The country may consider joining the alliance without fellow candidate Sweden, Pekka Haavisto said
Sweden's latest difficulties in obtaining Türkiye's consent to join NATO may prompt Finland to seek accession to the US-led military alliance alone, Finnish Foreign Minister Pekka Haavisto has indicated.
Helsinki and Stockholm submitted their applications for NATO membership together and would rather complete the process together as well, the top diplomat told national broadcaster Yle on Tuesday. However, Finland may decide to move forward on its own, considering Sweden's deteriorating relationship with Türkiye.
The Finnish government would "reevaluate the situation" should Sweden's bid take too long to be accepted by Ankara, the official said on the sidelines of a meeting of EU foreign ministers in Brussels. He said his government didn't expect any breakthroughs until after the upcoming general election in Türkiye, which is scheduled for May.
In an interview with Reuters on Tuesday, Haavisto said three-way talks involving Sweden and Türkiye may require a "timeout" for a "couple of weeks." Last week, he mentioned the idea of decoupling the two applications for NATO membership in an interview with Turkish media.
Turkish President Recep Tayyip Erdogan declared on Monday that his government would offer no support for Sweden's bid to join NATO, after Stockholm allowed a protest that involved the burning of a Koran. The demonstration was staged last weekend by activist Rasmus Paludan, a Danish-Swedish lawyer who heads up the Stram Kurs (Hard Line) party in Denmark.
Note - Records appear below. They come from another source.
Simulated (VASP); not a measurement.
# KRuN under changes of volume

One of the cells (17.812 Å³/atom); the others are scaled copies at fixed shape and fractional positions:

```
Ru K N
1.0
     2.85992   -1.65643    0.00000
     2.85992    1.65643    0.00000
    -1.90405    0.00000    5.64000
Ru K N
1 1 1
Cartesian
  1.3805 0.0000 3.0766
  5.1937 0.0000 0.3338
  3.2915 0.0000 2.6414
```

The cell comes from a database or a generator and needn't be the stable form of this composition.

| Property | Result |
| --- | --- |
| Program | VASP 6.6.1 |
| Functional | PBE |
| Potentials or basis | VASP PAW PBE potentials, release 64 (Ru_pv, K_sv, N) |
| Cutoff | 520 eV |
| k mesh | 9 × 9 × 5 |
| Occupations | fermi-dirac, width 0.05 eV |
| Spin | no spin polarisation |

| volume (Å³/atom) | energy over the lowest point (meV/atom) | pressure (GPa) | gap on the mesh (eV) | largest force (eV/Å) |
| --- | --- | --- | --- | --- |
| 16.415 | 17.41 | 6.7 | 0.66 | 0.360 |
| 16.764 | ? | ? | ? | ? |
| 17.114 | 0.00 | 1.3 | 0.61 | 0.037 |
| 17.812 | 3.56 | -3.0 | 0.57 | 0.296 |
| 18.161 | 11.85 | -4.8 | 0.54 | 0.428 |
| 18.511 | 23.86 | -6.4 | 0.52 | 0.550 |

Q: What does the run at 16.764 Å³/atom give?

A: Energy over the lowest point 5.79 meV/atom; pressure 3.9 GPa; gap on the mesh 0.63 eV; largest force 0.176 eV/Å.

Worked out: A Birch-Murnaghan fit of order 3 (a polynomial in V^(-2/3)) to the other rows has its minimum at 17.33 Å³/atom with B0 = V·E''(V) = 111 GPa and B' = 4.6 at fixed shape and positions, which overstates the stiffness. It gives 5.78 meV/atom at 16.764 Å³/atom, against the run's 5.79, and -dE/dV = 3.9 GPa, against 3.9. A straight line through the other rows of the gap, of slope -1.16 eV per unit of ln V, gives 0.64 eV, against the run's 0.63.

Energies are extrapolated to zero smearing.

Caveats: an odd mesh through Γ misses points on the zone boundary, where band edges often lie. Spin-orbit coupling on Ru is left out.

Haavisto criticized the demonstrators, stating they were "playing with the security of Finland and Sweden." The two Nordic nations, who remained neutral throughout the Cold War, claimed that they needed to join NATO due to a perceived threat from Russia.
Even before they formally applied last May, Ankara flagged its objection to their membership. The Turkish government accused Finland and Sweden of undermining its security with an arms embargo and failure to combat groups that Ankara considers terrorist organizations. The candidate nations pledged to address Türkiye's concerns.